ES: Yes! All the time. How do we challenge our customer and still be successful? I don't know the answer. I think we have a culture at Moore & Giles where you can try and fail, and it’s okay to make mistakes; even though we never want to make mistakes, it's part of it. Gosh, we have so many ideas and it's really about finding the right time, the right product, and marrying the perfect marketing and merchandising to it. There are so many things that apply.
JW: I imagine that could've been an impetus for you to get into collaborations, like the Richard Haines stuff, where it allows you to kind of defer some of that responsibility and see how well it goes over and meshes or doesn't. Is that part of it?

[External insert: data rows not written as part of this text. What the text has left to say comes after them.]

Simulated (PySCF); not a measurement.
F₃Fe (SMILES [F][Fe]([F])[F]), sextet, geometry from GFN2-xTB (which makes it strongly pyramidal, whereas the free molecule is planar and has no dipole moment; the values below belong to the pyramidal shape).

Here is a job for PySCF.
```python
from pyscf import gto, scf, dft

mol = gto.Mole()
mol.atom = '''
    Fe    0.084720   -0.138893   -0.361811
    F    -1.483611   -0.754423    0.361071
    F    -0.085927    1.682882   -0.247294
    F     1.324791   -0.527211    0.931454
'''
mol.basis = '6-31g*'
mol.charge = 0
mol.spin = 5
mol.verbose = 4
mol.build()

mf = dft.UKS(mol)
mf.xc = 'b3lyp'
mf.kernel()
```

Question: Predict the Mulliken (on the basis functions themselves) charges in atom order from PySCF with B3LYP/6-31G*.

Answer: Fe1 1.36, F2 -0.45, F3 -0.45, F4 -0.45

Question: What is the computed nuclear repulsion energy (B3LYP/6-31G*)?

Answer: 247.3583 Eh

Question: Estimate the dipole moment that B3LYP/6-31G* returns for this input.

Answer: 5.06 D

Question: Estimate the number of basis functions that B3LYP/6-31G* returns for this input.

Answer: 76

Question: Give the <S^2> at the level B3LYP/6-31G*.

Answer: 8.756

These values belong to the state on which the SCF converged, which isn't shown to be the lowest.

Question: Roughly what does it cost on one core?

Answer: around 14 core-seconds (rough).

ES: I think so. We talk a lot about collaboration internally. It allows us to sort of flex our creative muscles. One of the things we always look to do is to see leather differently. Leather just opens up a lot of new doors and is something that we've continued to explore in new ways; it takes some of these projects to be able to open up other possibilities. Richard Haines is very well known in a certain segment, but for our core customer, I don't think that most knew who he was. It’s our responsibility to educate and make the statement and have them really want it.
JW: What do you look to see out of young designers?
ES: If we were looking for a new designer, or to bring a second person on, I would look for a mix of creativity but also really hard work. Being able to hang on in situations you’re thrown into, and to have a point of view, is important and will serve these young designers well, wherever they go. You have to have a little mix of everything.